Becoming ‘glocal’

The missionary, like Jesus, should learn how to be both global and local. A new term has been coined: ‘glocal’.

By Stefano Giudici, Mccj

Sometimes, life seems too difficult, demanding, and excessive. Especially if I want to contribute to change the world (!), to transform it into something beautiful, better than what I see today. I want to follow Jesus, but the words “Go to the whole world” might sound scary, at times. I might feel crushed, overwhelmed, and powerless.

I am sure I am not the only one to experience that. It is a common feeling of many missionary women and men, who move out of their comfort zones and decide to live ‘somewhere else’, at the borders, at the margins or peripheries – situations that have nothing of the brilliant clarity and security of the centre. What to do? Can I do something?

Then, I pray and reflect. Is it really so difficult? What if it were only a matter of changing eyes? Or modifying the lenses of my glasses? Or becoming aware of my point of view – that is, where I stand to look at others and the world? Yes, because where I stand determines what I see.

In my approach to this complex and complicated world, I often recognise two temptations: pessimism (‘everything is dark…’) or contempt (‘everyone is wrong…’). All too often and all too easily, I see the world as a place of perdition, inexorably sliding away from God’s law. Narrating about Africa, for example, I tend often to start from the dark side: all sort of problems and challenges affecting millions of people stuck in poverty.

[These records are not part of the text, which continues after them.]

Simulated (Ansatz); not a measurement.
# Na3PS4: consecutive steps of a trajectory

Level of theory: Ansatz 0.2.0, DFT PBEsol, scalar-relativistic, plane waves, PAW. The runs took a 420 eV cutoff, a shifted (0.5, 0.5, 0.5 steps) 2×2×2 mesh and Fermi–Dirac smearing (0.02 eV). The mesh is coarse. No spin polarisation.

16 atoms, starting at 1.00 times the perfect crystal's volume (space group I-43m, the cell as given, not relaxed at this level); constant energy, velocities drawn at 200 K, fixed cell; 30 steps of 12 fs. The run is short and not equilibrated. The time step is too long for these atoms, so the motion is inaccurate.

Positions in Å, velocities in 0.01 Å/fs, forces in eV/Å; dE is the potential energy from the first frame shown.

Of course, my head is spinning, and I feel dizzy. How can I cope with millions of situations? How can I deal with such a complexity? Do you remember the Gospel? “How do we get enough resources to meet the needs of such a large crowd?” (cf Luke, 9 10-17).

Jesus was not the man of great crowds, although he had them always following him (“… and a large crowd followed him” is like a refrain in the Gospels). On the contrary, he saw the single person, the one in front or behind him, in real need and hope. He was able to spent time (to ‘waste’ time, I would say) with that single one, regardless of the others. Crowds and leaders were all pressing on him: “C’mon! Why do you waste time with one, when you can save many? In fact, you can save all!”

Detecting, perceiving, discerning the small, the single, the unique, is the way to gain a new perspective on the global. Noticing the individual to understand the crowd. Healing one to transform many. This was the strategy of Jesus. He lost sight neither of the single, nor of the crowd. He was glocal, simultaneously local and global, here and everywhere. For me and for all.

Surely, the outgoing, missionary Church can learn something from Jesus. I have forgotten – or, maybe, I have never learnt – how to keep together the needs and demands of the concrete person in front of me and the complex challenges of the global world. They are connected.

Only when we see them connected, we understand the real dimension of the problems. And only then, will we be able to intervene more effectively.